This isn't the kind of question I get everyday and I told her that from the Eastern Orthodox Christian point of view, "mysticism" was not something weird or exotic but a genuine part of Orthodox Christianity going back to the beginning of the Faith. The term unfortunately has been hijacked by those enamored with the so called trendier parts of Eastern religions and new age movements.

The Eastern Orthodox Faith teaches, and that is exclusively from where I am speaking, that a mystic is a spiritual person who has the Holy Spirit within and this is confirmed by the uninterrupted remembrance of God. The mystical life is a life in which the gifts of the Holy Spirit are pre-dominant over human effort. This life is not just for the elect. It is open to all who wish to discipline themselves in prayer, contemplation and meditation on the divine. It is to seek the transcendent God in the immanent person of Jesus Christ.

I'm not sure I satisfied the question of my two new friends, but at least I encouraged them to seek a deeper understanding of Christianity in the unending wealth of writings from the fathers and great saint theologians of the Eastern and Western Church.

I wish I could have spoken to that young man to at least introduce him to the writings and thoughts of the great Christian mystics of our Holy Tradition. St. Simeon the New Theologian, the 11th century saint and mystic of the Orthodox Church would have understood his spiritual hunger and yearning. For the great saint said: "We each carry within our hearts a divine element. Torn from the womb of existence and ushered, crying, into this world, we spend all our energies in the pursuit of a state of happiness. This restless, incessant drive is no more than that divine element within us seeking its origin."

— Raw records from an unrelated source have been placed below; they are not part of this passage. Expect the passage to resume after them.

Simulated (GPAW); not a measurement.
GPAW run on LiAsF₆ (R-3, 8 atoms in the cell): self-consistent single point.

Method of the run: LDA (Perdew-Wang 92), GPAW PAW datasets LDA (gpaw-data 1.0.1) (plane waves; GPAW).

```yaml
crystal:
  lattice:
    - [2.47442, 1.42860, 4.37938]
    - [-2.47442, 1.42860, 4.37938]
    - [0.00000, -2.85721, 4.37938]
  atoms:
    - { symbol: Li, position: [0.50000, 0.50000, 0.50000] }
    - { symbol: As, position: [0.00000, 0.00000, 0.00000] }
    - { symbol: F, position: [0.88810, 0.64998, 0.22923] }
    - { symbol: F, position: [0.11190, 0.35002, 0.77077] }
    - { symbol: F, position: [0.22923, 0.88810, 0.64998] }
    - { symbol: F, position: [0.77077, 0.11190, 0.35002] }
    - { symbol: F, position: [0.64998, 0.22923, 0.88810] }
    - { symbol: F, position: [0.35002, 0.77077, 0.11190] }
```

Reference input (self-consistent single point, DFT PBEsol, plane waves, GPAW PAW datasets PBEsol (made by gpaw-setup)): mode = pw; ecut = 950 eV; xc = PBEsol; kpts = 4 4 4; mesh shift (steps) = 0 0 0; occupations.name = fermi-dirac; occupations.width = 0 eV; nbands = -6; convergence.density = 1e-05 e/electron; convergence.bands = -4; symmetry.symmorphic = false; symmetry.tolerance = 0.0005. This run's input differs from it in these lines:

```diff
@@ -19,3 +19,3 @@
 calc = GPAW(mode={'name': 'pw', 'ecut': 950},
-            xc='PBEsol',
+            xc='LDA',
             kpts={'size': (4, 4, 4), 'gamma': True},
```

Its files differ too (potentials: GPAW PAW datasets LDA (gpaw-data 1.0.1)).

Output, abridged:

Indeed in one form or another we are all seeking a deeper, more meaningful and personal experience of God. It seems that divine element is within all of us. We can never be truly content until the creature-us-connects with the creator-God.

Jesus beautifully reminds us of this in the Gospel of Matthew 6:33. "But seek first the Kingdom of God and His righteousness, and all these things shall be added to you." Even for the mystic, the Kingdom of God is to experience the rule of God, to acknowledge the authority of God, to recognize God's right to be the formative and final voice for the decisions we make in our faith and practice. It is simply the power of the Holy Spirit leading us to the uninterrupted remembrance of God.